Pakistan Targets Militants

COMBINED REPORTS


ISLAMABAD, Pakistan -- Amnesty International expressed worries Monday that a crackdown against political and religious violence in Pakistan could lead to arbitrary arrests and detentions.


About 200 people have died in violent clashes between Sunni and Shiite Moslem extremists in eastern Punjab province since the start of the year.


Meanwhile, in southern Sindh province, more than 150 have died in street fighting between rival factions of a militant minority party.


Thousands of paramilitary troops have fanned out across Punjab and Sindh to combat the spread of violence, and police have arrested hundreds of militant activists in both areas.

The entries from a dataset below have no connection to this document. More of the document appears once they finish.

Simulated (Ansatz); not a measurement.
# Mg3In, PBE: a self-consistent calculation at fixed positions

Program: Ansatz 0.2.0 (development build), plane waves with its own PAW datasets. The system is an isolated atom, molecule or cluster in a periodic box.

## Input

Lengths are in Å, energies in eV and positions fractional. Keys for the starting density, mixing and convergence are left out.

Sixteen people were killed in Shiekhupra and Mondka village near Multan on Saturday, only a day after 12 people died in attacks on Sunni mosques in Lahore and Multan.


Officials said several hundred paramilitary personnel would guard places of worship and sensitive sites in major cities.


Residents said paramilitary troops Monday moved into Mondka village where shops remained closed for the second day running and tension remained high. Some 800 demonstrators in the small village of 10,000 people staged a protest rally, they said.


The participants barricaded roads and chanted slogans against the police, demanding the arrest of the killers, they said. Police said 25 suspects taken into custody were being interrogated in connection with terrorism in Mondka.


The National Assembly is mulling anti-terrorism legislation that would give police wider powers to arrest and detain suspected militants.


The London-based human rights group said such a move "has been tested and proved counterproductive in the past.'' It also criticized existing legal provisions concerning the arrest and detention of suspects. The group said Punjab police have arrested dozens of Sunni and Shiite activists and held them under an ordinance that allows detention without charges for up to three months.


"Time and time again police appear to be using [the ordinance] simply because they did not have sufficient evidence to bring charges against suspects,'' the group said in a statement.


Punjab police have said they are holding only 60 activists, against whom they have enough evidence to levy criminal charges.


"Their cases will soon be referred to special anti-terrorist courts,'' said Lahore police inspector Jahan Burki on Sunday.


The federal government has appointed two judges to run special courts that only will hear cases related to sectarian and political violence. Pakistan's judiciary initially balked at pressure from federal authorities to establish the courts.


In a crackdown in Sindh, police have arrested hundreds of people from the militant Mohajir Qami Movement and other opposition parties, Amnesty said.